Monday, June 07, 2010

Monetary machinations and media sorcery.

I was browsing through the tv listings at tv.yahoo.com and came across an advertisement that claimed that The Wall Street Journal reported the end of Walmart. Since the ad was a graphic image and not actual text I figured it was bogus, so I thought I would check it at wallstreetjournal.com. When I got there it was a page that requires a user to subscribe for a fee.

I almost considered paying for a subscription to The Wall Street Journal, but I was reminded of my experience taking economics and accounting in college. The books were old, and I was taking economics and accounting in the spring of 2008, during the worst recession since the great depression. What part of ironic is missing from that? If enough people who studied economics and accounting actually got the correct information, we wouldn’t be where we are today.

So I wondered how many people read The Wall Street Journal. They appear to be the authority on financial news. The publication has been around since 1889 and has a reputed circulation of 2.1 million copies and nearly half a million online subscribers. So, why are we in a huge recession?

Wait a minute. The subscriptions and circulation don’t cover the entire population of the United States, around 307 million people. So now the question is this: Did everyone who subscribed to The Wall Street Journal come through the recession smelling like roses? How many people who took college economics and accounting survived the recession?

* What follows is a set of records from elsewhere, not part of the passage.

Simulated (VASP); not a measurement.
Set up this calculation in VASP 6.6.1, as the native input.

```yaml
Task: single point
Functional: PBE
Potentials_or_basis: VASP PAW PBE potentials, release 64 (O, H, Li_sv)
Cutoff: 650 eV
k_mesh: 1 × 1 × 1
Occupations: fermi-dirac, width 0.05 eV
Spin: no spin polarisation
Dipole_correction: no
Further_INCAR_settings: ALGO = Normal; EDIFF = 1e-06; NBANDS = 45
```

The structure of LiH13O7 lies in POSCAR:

Every day I opened my books I wondered if the information I was learning was any good at all because of the recession. Now that I thought about it for a while, those who participated in the marketplace deserve all the credit for the recession. Two million or so people out of three hundred million read The Wall Street Journal, and very few people are studying for their MBA degrees. I imagine that they weathered the recession very well indeed, but businesses failed, so there are those among the financial experts who know something more than just the old economics and accounting textbooks.

I studied communication too, so I recognize that certain information is for public consumption, and other information is deliberately convoluted. Should you get all your investing ideas from watching CNBC or reading the Wall Street Journal, or should you go to the trouble of looking up a company’s annual or quarterly financial report using EDGAR at www.sec.gov?

I figure most people regard the mass media with such validity and credibility that they don’t question the sources and dig themselves a recession, while others analyze the mass media to predict the behavior of the public reaction to it for financial gain.

Such examples of public behavior to media would be the “Oprah Effect.” [http://www.cnbc.com/id/29961298/ ] Oprah Winfrey one day might mention a product and the next day the person who created it could be a millionaire. That example is one of the clearest. Another example is the recent jobs report put out by the White House on Friday that showed most of the recently created jobs were temporary census workers. That information combined with the BP oil spill and Hungary being added to the growing list of European countries in financial trouble, caused a massive sell-off of stocks in Wall Street, which in turn dragged down the stock market.

Monday, some traders on Wall Street will swoop in like vultures to buy up stocks that suddenly became cheap, causing the market to go up, but less. The trend from February through April was a steady increase in stock values, but ever since, the industrial averages are stepping down. Two steps down, then one step up. Some bit of information keeps changing the game week to week.

To find out what happened I went to Google Finance and looked at the index timeline. [http://www.google.com/finance?q=INDEXDJX:.DJI,INDEXSP:.INX,INDEXNASDAQ:.IXIC ] Google saw fit to place news releases along the timeline and one source that looked appealing was found at Bloomberg.com published April 28, 2010 ” S&P 500 May Drop After ‘Ultimate Squeeze’: Technical Analysis”. [http://www.businessweek.com/news/2010-04-28/s-p-500-may-drop-after-ultimate-squeeze-technical-analysis.html ] The headline itself predicted the current trend, and it doesn’t look likely to change anytime soon.
The uptrend appears to result from slightly improving earnings reports, while the downtrend follows news from Europe, employment numbers, or some other news related to government, like new regulatory legislation in the works.

One might think that the stock market is punishing the country for having elected a Democrat President of the United States. Either that or deregulation throughout the eight years of the Bush administration is meeting its karma in the form of bank failures, financial bailouts, E-coli and Salmonella outbreaks, coalmine and oil rig explosions, lead and cadmium in consumer products, and who knows what else lurks on the horizon. Either way, the layoffs started soon after the election of Barack Obama.

When I look at a news story, I wonder it was published literally for its own value, or intended to move the public or some audience to a certain action. Real stories about events concerning individuals aside, news about trends, numbers, or groups of people have the potential to be falsified or distorted to motivate the public.